Why is this all so important? Sixty years ago Texaco Inc. drilled a wildcat well in southeastern San Juan County, the No. 1 Navajo C, into the porous, marine limestone rocks of the Paradox Formation and discovered Greater Aneth oil field—the largest oil field ever found in Utah. Greater Aneth has produced over 479 million barrels of oil as of January 1, 2016. The field still has 445 active wells, which produce over 11,000 barrels of oil per day, and should continue to be a major contributor to Utah’s oil production for many years to come. Dozens of similar but smaller fields have since been discovered and produce oil throughout this region of Utah referred to as the Paradox Basin.
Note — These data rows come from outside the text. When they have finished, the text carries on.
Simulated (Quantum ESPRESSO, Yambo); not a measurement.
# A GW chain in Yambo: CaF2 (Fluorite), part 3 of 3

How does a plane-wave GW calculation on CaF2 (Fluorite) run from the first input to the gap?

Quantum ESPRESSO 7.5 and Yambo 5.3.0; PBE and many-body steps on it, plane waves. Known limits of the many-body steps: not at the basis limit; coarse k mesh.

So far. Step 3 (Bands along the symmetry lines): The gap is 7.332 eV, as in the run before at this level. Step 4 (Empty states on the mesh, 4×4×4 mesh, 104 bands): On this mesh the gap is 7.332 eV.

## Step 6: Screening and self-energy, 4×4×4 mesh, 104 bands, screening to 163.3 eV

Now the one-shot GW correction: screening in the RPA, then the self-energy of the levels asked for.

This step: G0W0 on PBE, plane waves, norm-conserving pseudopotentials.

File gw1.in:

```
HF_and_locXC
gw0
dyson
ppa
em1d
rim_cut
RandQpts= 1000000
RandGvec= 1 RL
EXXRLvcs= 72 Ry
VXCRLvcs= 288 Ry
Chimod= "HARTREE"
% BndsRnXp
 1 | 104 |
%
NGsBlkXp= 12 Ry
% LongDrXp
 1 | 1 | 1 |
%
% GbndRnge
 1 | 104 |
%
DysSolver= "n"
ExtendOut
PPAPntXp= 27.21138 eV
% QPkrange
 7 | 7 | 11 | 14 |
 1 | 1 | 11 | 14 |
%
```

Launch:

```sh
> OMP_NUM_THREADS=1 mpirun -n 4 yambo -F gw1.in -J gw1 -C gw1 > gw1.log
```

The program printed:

The Utah Core Research Center (UCRC) has an incredible collection of cores taken from wells in Greater Aneth and surrounding fields that produce from the Paradox Formation, generously donated by the various oil field operators and petroleum exploration companies over the years. Once slabbed (cut in half), these cores show, up close and personal, all the various environments of deposition (ooid shoals, skeletal banks, algal mounds, etc.) that existed during Pennsylvanian time in southeastern Utah. They also show the diagenetic changes that have occurred over the millions of years since and how those events affect oil production. Additionally, the rocks in cores indicate sea level fluctuations and cyclicity, important factors in understanding differences in oil production from one well to another and identifying new drilling locations.

The characteristics of the Paradox Formation observed in the Aneth field cores provide outstanding teaching tools for geology students. Professional industry geologists also use these cores to help search for potential new oil fields in Utah or better understand how to recover more oil from existing fields. The cores are also used to help explore for similar fields elsewhere in the world, especially where cores are not available.

For example, Greater Aneth cores have been used in several major Utah Geological Survey (UGS) studies designed to increase production from other nearby fields, reduce drilling risks, and lead to new discoveries. Greater Aneth was also a focus of a major UGS field characterization project to enhance oil production from this very mature field by injecting carbon dioxide gas into the porous rocks to force remaining oil out, thus extending the life of the field (see article titled “Geological Sequestration of Carbon Dioxide and Enhanced Oil Recovery— the Utah Geological Survey’s Efforts to Reduce Global Warming While Increasing Oil Production,” 2007 Survey Notes, v. 39, no. 2, p. 4–7).

The great British geologist, Sir Charles Lyell, in his three-volume Principles of Geology, published in 1830–33, popularized one of the first concepts of modern geologic thought, “The present is the key to the past.” I would add that the Paradox Formation cores at the UCRC from Aneth and other fields are keys to understanding Utah’s geological past.